Matrix Differentiation proof II

Question

Someone asks a different part of this question here. I wonder how can we derive from (46) to (47)? Especially how to think the way to get the transpose?

Answer 1

I think the confusion might be coming from the row/column conventions for matrix calculus, which are often not well-explained in courses.

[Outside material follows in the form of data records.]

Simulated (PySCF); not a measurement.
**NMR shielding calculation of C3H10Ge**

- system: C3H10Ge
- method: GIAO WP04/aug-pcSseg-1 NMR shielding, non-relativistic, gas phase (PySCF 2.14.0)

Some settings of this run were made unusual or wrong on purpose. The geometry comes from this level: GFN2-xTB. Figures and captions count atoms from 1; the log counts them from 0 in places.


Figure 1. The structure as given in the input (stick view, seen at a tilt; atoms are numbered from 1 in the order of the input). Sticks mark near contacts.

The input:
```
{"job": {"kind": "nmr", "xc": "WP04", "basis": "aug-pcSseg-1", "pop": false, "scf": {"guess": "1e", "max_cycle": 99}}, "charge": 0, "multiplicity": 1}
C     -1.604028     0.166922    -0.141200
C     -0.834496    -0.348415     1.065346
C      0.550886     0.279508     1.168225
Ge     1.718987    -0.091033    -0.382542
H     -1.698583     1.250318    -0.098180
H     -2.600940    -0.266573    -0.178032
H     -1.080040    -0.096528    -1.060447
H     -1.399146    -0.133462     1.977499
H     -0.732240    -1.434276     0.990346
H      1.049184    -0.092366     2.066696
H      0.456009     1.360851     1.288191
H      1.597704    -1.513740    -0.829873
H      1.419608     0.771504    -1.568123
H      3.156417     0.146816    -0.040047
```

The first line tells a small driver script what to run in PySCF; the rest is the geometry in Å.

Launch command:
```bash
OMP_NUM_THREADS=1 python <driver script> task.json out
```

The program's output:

The important thing to remember is that matrix-vector multiplication can be defined per-component by $$ [Ax]_{i} = \sum_j a_{ij} x_j $$ And, for the transpose, we get $$ [A^Tx]_{i} = \sum_j a_{ji} x_j $$ So, (46) can be rewritten as: $$ \frac{\partial \alpha}{\partial x_k} = \sum_j a_{kj}x_j + \sum_i a_{ik}x_i = [Ax]_k + [A^Tx]_k $$ Clearly, the quantity $\frac{\partial \alpha}{\partial x}$ should be a vector with components $\frac{\partial \alpha}{\partial x_k}$. Now, we are looking at the Jacobian of $\alpha(x)=\sum_{i,j} a_{ij}x_ix_j$, so it should be a row vector. However, we have written the above as components of column vectors. So it is better to write: $$ \frac{\partial \alpha}{\partial x_k} = \sum_j a_{kj}x_j + \sum_i a_{ik}x_i = [x^TA^T]_k + [x^TA]_k $$ Note this makes no difference to the components since a transposed vector has the same components for a given index. However, now we correctly get a row vector when we generalize this as a matrix derivative: $$ \frac{\partial \alpha}{\partial x} = x^TA^T + x^TA = x^T(A^T+A) $$ by simply removing the component index.

Hopefully this way of looking at it helps!